It’s a seductive proposition. The population is increasing and new homes aren’t keeping pace, ergo, if there are fewer people, there will be more available homes. I’ve recently had the experience of marking undergraduate papers about causes of the housing crisis and about a quarter of them attributed population growth and immigration as the main factors. Interestingly, this is not something I’ve ever taught and I’d guess that about half of those making the argument are themselves immigrants. I’m pleased they’re thinking for themselves, but worried how this crude argument is being internalised, particularly because it doesn’t stand up to scrutiny.

According to the Office for National Statistics (ONS), there were 24,782,800 households in England and Wales on Census Day 2021. On the same date, according to the ONS, there were 26,394,777 dwellings in England and Wales. So, the number of homes exceeded the number of households by 1,611,977.  

Anyone wanting to attribute the housing crisis to population or immigration needs to look elsewhere.

As Professor Danny Dorling has been arguing for years, the housing problem is primarily one of distribution, not supply. Also drawing on 2021 Census data, the ONS points out there were 1.6 million empty homes in England and Wales. There could be a variety of reasons for this, but the ONS estimates 12% of empty homes are second homes.  The BBC reports that the number of short-let holiday homes has risen by 40% in the last three years.

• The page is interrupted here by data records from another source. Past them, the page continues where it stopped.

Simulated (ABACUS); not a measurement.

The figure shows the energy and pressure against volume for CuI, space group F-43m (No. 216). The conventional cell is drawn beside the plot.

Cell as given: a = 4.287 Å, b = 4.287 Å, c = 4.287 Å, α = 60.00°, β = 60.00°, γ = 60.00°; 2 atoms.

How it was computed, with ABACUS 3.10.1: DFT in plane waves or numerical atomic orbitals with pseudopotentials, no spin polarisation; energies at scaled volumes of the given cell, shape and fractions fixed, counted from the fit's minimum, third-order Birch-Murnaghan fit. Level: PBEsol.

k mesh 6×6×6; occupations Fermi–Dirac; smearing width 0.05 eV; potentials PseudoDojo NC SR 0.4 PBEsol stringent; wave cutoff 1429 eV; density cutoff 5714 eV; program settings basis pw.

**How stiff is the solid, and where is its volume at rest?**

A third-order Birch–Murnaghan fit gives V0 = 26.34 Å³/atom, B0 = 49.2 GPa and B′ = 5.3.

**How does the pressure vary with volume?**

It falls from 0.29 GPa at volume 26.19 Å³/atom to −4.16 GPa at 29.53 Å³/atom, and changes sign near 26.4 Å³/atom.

As most of my students have grasped, almost every element of UK housing policy for the last 40 years has encouraged the use of housing as a form of financial speculation and it has created a complex web of vested and conflicted interests that is very difficult to unpick. Instead of addressing these issues, it is much easier to look at population growth and immigration, precisely the scapegoating strategy of the current government, its Labour shadow and the Farragists

There’s nothing new about this phenomenon. I’m reading a lot about the Jewish left in early 20th Century New York City at the moment. From building a genuinely radical, at times revolutionary, alternative to the brutality of emergent industrial capitalism, by the 1920s, some leading trade unionists and socialists were retrenching towards a “no more immigration” policy. In part, they were responding to the pressure from members and constituents living in over-crowded, over-priced, privately-rented slum housing, seeing more people arriving on the same boats they had got off themselves only a few years earlier. (By the way, most of these people would be classified as “illegal” today, arriving as they usually did without legal documents and with the assistance of “traffickers”.)

The full folly of this pandering to reactionary, divisive sentiment was brutally exposed soon afterwards, when an enfeebled left tried to respond to the rise of fascism. We’re not there yet. But allowing false arguments about housing shortage to circulate freely is a vital weapon of mass distraction in the hands of the profiteers and racists.